Wednesday, January 14, 2015

A Cold Sunday for a Warm Event, January 14, 2015

Families are the compass that guides us,
the inspiration to reach great heights,
and our comfort when we occasionally falter.
~Brad Henry

A 150th Anniversary. On Sunday, January 15, 1865 in Owen County, Indiana, our ancestors William Spear and Margaret Frances Williams were married. Why in the world would anyone chose this particular day to get married? The middle of January is the coldest time of the year in Owen County, the average high and low temperatures being 34 and 15 degrees!

Bill's grandfather James Spear had immigrated to America from Armaugh, Ireland around the turn of the 19th century, being one of the most recent immigrants from Europe in our family tree. The Spear family settled in Ohio at first, then immigrated to Indiana in the mid 19th century. The Williams family also had recently immigrated to Owen County in the new state of Indiana, but they had come from nearby Kentucky.

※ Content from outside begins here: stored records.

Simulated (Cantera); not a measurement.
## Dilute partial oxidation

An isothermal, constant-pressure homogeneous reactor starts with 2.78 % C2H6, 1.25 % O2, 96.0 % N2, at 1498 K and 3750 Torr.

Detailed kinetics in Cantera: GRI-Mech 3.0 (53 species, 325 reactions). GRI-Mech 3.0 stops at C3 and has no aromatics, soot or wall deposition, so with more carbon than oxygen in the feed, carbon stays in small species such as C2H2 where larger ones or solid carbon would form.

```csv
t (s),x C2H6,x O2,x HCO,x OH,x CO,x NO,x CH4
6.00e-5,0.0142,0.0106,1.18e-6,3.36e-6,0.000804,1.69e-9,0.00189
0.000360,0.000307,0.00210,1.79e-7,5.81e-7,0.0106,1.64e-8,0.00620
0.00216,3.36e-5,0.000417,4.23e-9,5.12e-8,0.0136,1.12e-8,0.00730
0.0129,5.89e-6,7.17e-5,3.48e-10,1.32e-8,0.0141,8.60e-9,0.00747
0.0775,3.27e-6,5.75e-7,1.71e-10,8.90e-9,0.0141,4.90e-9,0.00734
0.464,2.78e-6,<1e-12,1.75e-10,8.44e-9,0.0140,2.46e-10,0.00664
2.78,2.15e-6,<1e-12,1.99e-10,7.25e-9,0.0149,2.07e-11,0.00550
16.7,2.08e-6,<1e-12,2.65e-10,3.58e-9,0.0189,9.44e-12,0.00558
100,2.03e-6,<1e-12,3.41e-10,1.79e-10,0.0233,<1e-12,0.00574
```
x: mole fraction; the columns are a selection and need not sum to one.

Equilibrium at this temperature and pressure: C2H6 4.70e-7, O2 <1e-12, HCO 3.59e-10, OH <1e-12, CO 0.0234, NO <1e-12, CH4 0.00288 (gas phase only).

We can only guess why the young couple Bill and Maggie simply could not wait for summer or even spring to get married. Recent years had been emotionally exhausting for them. Bill had married Caroline Spear (Maggie's older sister) in the spring of 1861, with a child, Isolena Belle, being born to them in the spring of 1862. A year later, 24 year old Caroline died, leaving an infant daughter, a devastated husband, and a brokenhearted family, including her sister Maggie.

The first picture (above) shows Margaret (Maggie) Frances Williams Spear with her stepdaughter Isolena Belle Spear (at 3 years old on the right) and Maggie's first child, the infant Caroline (Callie) Spear in her lap. Taken in 1865, this may be the oldest family picture I have ever seen. I found it in a Davis family history (Our Heritage Generations Past and Present) compiled in 1995 by Jerry Davis and Ronald Davis.

In January 1865 when Bill and Maggie were married, the Civil War was still in full swing. At its beginning many thought it would last but a few months with minimal deaths. But by 1865 it had stretched on interminably with hundreds of thousands of young deaths, many of them from Owen County. The numbers continued to climb and the heartbreak all across the country only grew.


After burying his young wife Caroline, Bill found great solace in his sister-in-law Maggie Williams -- 13 years his junior. It was solace that turned to love. And sometime in the early winter of 1864-1865 they decided to marry and refused to wait till spring when "a young man's fancy lightly turns to thoughts of love" (Tennyson). So in mid-January, in the dead of winter, they were joined in holy matrimony.

A small church had recently been started by new residents of Owen County, the New Union Church of Christ. According to "The Churches of Christ in Owen County, Indiana" (by Rev. A.T DeGroot), Bill and Maggie and many other ancestors of ours were members of that church. It may have been in that little church on Rattlesnake Rd, northwest of Spencer that they were married.

Just as the marriage of Bill and Maggie in January, 1865 marked the beginning of better times for the Spear and Williams families, that same month marked the beginning of better times for our country with the end of the Civil War in sight. Bill and Maggie did not know it at the time but on the day they got married, January 15, 1865, Ft. Fisher, North Carolina, a major Confederate sea port, fell to Union troops, an effort supported by numerous Indiana soldiers. It was a major defeat for the Confederate cause, one more indication that the war would soon draw to an exhausting close.

Bill and Maggie's winter wedding 150 years ago was an act of defiance. It defied the elements by refusing the let winter get in their way. It defied convention by refusing to wait till spring. And for Bill and Maggie it even defied the spirit of the times, dominated by the horror and sadness of war.

Bill and Maggie eventually had 8 children. The second picture (above) shows Maggie (middle right) with 6 of their children: Callie, Pearl, Clayton, Sarah, Morton, and Effie (with the guitar). On January 1, 1896 their oldest child, Callie Spear, would marry James Brooks Davis. The first of Callie and Jim's 7 children -- and one of Bill and Maggie's grandchildren -- was Bura Emerald Davis, my paternal grandmother.

It has been exactly a century and a half since Bill and Maggie married, an event that is still a cause for celebration. After all these years the power and the marvel of their love remains and the effect of their devotion to one another still moves us.

Congratulations to Kim and Jeff! One of Maggie and Bill's Great Great Granddaughters is Kim Boyd Ortiz-Clark who will celebrate a January wedding anniversary this Sunday. She and Jeff Clark of Blue Springs, Missouri, were married 8 years ago on January 18, 2007.

Kim: 8 years have gone by so fast. Jeff is thinking more about retirement. We are looking into getting a motor home. Oh dear, we must be getting old lol but it sounds like fun to me. We have our house on the market, so after it sells .......our life may change. This picture of the two of us was taken 2 weeks ago in San Diego.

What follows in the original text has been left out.